U.S. authorities have laid charges against a research analyst for trading and tipping others ahead of a 2009 acquisition by computer giant IBM.
Federal prosecutors charged 33-year old Australian citizen Trent Martin, who worked at a Connecticut brokerage firm, for purchasing shares of SPSS before IBM agreed to the US$1.2 billion deal. He was also charged with passing the information to others, including his roommate.
On November 29 the Justice Department and the Securities and Exchange Commission charged two former stockbrokers, including Martin's roommate, for their roles in the alleged insider trading scheme.
The three and others made more than US$1 million by trading ahead of the acquisition, prosecutors said.
Martin was specifically named as the source of the information in instant messages between the two brokers, Thomas Conradt and David Weishaus, authorities said.
In a July 2009 message, referring to Martin by name, Conradt wrote: "holy f*** . . . god trent told me not to tell anyone . . . big mistake," according to the indictment unsealed on Wednesday.
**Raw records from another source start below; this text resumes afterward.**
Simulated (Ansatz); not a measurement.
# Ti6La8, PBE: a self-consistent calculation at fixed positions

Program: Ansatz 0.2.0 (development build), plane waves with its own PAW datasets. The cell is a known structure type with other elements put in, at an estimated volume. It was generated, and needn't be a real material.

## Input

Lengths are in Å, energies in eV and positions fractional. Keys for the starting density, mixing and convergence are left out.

Weishaus responded, "eh, we'll get rich."
Martin, an Australian citizen, was arrested on December 22 in Hong Kong, the Justice Department said. The FBI claims Martin was en route to Australia after learning of the SEC investigation.
He has been charged with one count of conspiracy to commit securities fraud and one count of securities fraud. The conspiracy charge carries a maximum potential penalty of five years in prison and a fine of US$250,000 or twice the gross gain or loss from the offense. The securities fraud charge carries a maximum potential penalty of 20 years in prison and a maximum fine of US$5 million.
Martin could not immediately be reached for comment.
IBM agreed to pay US$50 per share for SPSS, a 42 percent premium to SPSS' closing price on the day before the purchase was announced.